One of the Great Feasts of the Church, the Annunciation of the Theotokos, typically happens during Lent. It is celebrated at about the equinox—where hours of daylight and of darkness are equal—yet in the springtime, the light is beginning to gain prominence, the Saviour is come and the darkness cannot withstand the onslaught.
The Apostle Luke narrates to us the event.
Our world would find this a very strange event because our world has rejected belief in angels and the spiritual world. Indeed, many who call themselves Christian have rejected them—”Angels are fine for moral stories, fairytales on the level of Aesop’s Fables,” they tell themselves, “but have no place in our modern understanding.” They may have reasoned: “We will be ridiculed if we believe in angels.”
But this is not the view presented in the Bible. If the Resurrection is true, if we believe that though we die we will rise again, then angels must be true. God in his mercy set angels over Creation to govern each aspect, to lead us to the Truth. But humanity, when they encountered these spiritual beings, offered them worship rather than worshipping the Creator; the nations of the Earth rejected the Creator for the sake of worshipping created beings. We know of some of these events from antiquity, written from the perspective of the “victor”—for example, the overthrow of Cronus where one of the sons of God, Zeus, usurped his father’s place.

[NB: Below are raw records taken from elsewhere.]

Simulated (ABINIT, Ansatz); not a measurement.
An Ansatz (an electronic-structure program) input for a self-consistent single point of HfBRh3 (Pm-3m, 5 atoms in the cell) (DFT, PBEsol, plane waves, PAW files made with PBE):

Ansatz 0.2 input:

Yet God, in his love for us, did not forsake us: he was able to find one who would offer worship to God and not to creatures, Abraham. And from Abraham came Isaac, and from Isaac Jacob, and from Jacob came the Twelve Patriarchs and a new nation who was called to remain faithful. And out of this new nation came one who could say in all purity and holiness to the Archangel, “Behold, I am the handmaid of the Lord; let it be to me according to your word.”
My dear brothers and sisters, the Theotokos was not shocked to see an angel before her: she knew of their existence and of the existence of demons also. And by her word the Word became human that we might become divine. Pray that we too may be aware of angels and demons that we may ask the prayers of the former and contend against the latter.